Coral Sea Commonwealth Marine Reserve
IMPORTANT INFORMATION FOR MARINE USERS
Until a management plan comes into effect transitional arrangements apply.
- Under the transitional arrangements, there are NO CHANGES ON THE WATER for users of new areas added to the Commonwealth marine reserves estate.
- NOTE: There are no changes to management arrangements in the marine reserves that existed prior to the establishment of the new reserves, that is, the same restrictions on activities will continue to apply even where those reserves have been incorporated into new reserves.

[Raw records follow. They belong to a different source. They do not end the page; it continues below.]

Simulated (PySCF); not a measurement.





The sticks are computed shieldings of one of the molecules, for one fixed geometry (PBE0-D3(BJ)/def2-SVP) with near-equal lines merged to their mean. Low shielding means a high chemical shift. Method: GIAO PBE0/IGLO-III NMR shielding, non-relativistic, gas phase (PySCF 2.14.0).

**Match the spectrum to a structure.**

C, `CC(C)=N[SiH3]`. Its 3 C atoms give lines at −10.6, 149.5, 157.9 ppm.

Click on the map to find out more about the Coral Sea
The Coral Sea marine region is a remote ocean ecosystem recognised for its unique physical, ecological and heritage values. The environmental significance of the Coral Sea lies in its diverse array of coral reefs, sandy cays, deep sea plains and canyons. The Coral Sea islands and associated reefs support critical nesting sites for the green turtle and a range of seabird species such as noddies, terns, boobies, frigatebirds and tropic birds. The reefs are also renowned for the diverse range of predatory fish such as albacore, yellowfin and bigeye tuna, broadbill swordfish, marlin and sharks that regularly pass through them. The Coral Sea Commonwealth Marine Reserve protects the waters of the Coral Sea that fall within Australia's Exclusive Economic Zone.
The new Coral Sea Commonwealth Marine Reserve covers 989 842 km2 and is an important national asset in near pristine condition. The reserve will be managed for the primary purpose of conserving the biodiversity found in it, while also allowing for the sustainable use of natural resources in some areas. The reserve includes the different marine ecosystems and habitats of the Coral Sea marine region and will help ensure our marine environment remains healthy and is more resilient to the effects of climate change and other pressures.
The Coral Sea Commonwealth Marine Reserve will provide additional protection for many species listed as endangered or vulnerable under Commonwealth legislation or international agreements, including the endangered loggerhead and leatherback turtles and the critically endangered Herald petrel. The reserve also supports the world's only confirmed spawning aggregation of black marlin.
Sites of high productivity in the reserve, such as those around seamounts, are important aggregators for a range of species including lanternfish, albacore tuna, billfish and sharks. Large marine mammals journey hundreds or even thousands of kilometres to breed in the reserve, or to travel through en route to breeding areas.
The new Coral Sea Commonwealth Marine Reserve encompasses the former Coral Sea Conservation Zone, former Coringa-Herald National Nature Reserve and former Lihou Reef National Nature Reserve. Transitional management arrangements apply until a management plan for the Coral Sea Commonwealth Marine Reserve is in place.
Find out more
- New Coral Sea Commonwealth Marine Reserve (includes the former Coral Sea Conservation Zone, former Coringa-Herald National Nature Reserve and former Lihou Reef National Nature Reserve)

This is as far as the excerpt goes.